Take responsibility/ ownership

  • Weak upward and outward leadership.
  • Pointing fingers upward at more senior management or blaming others for your own or your organization's problems.
  • Easily giving up or becoming cynical about seemingly intractable organizational, market, political, or other external factors.

Higher commitment/ engagement

  • Not involving people in your organization in open discussions and shared problem solving.
  • Plenty of micromanagement and "snoopervising." Little delegation and development of team members.
  • Not openly sharing goals, successes, and failures.
  • Management perks and privileges like reserved parking accentuating organizational hierarchy.

More innovation/ creativity

  • Not constantly trying new approaches, learning, and changing.
  • Discounting ideas or "happy accidents" that aren't in the plan or don't come from the "right people."
  • Very little personal experimentation.
  • Failing to encourage and learn from good tries that don't quite hit the mark the first time.

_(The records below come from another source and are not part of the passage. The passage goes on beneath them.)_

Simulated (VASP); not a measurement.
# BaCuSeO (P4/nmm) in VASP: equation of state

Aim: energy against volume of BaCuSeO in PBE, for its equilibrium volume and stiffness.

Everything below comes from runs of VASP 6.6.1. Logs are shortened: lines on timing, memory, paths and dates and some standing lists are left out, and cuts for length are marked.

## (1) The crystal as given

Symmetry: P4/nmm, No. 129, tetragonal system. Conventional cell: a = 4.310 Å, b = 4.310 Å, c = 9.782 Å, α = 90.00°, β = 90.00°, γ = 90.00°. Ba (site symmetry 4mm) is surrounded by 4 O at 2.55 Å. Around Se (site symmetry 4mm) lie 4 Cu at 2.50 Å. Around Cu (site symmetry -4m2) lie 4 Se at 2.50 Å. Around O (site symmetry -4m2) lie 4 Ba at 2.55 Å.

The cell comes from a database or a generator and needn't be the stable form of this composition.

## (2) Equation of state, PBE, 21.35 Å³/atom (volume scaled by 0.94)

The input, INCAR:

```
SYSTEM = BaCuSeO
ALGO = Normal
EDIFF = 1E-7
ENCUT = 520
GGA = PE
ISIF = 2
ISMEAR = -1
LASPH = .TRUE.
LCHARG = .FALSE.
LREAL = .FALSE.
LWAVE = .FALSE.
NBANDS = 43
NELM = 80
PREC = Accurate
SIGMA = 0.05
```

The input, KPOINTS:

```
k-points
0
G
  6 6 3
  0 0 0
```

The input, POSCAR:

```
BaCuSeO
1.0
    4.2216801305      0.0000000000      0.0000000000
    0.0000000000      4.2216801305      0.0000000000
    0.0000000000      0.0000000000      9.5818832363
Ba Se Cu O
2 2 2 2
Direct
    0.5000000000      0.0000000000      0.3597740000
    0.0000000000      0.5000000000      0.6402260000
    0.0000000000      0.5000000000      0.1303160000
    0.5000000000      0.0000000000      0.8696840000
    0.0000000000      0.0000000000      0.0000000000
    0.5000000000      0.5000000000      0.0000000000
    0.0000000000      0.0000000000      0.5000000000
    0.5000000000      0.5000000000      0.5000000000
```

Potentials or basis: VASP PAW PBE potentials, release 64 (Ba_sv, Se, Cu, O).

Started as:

Thoughts That Make You Go Hmmmmm... on Leading by Example
 

"The most effective communication is face to face. The most believable communication is behavior."
Author unknown

"From this body of research, we discovered that emotional intelligence is carried through an organization like electricity through wires. To be more specific, the leader's mood is quite literally contagious, spreading quickly and inexorably throughout the business."
Daniel Goleman, Richard Boyatzis, and Annie McKee, Emotional Intelligence researchers and authors

"As they emulate our behavior, they show us ourselves in a clearer way."
James Redfield, The Celestine Vision: Living the New Spiritual Awareness

"Customers who are ill-treated by a poorly trained associate, or employees working side by side with someone clearly incompetent, surmise that the business doesn't respect them. And their anger spreads outward: from the unacceptable employee to the manager who hired him, to the person who trained him, to the manager who hired the trainer, and so on."
Leigh Buchanan, "Sweat the Small Stuff," Harvard Business Review

Another Case of Bolt-On Change Programs versus Built-In Processes

60 - 70 percent of initiatives to introduce new organizational direction, change the culture, improve customer service or quality levels, maximize investments in technology, and the like either fail outright or fall way short of their original goals. Whenever I am facilitating a management team retreat, efforts that are destined to head down the road to failure have telltale signs showing up fairly clearly during or shortly after the session.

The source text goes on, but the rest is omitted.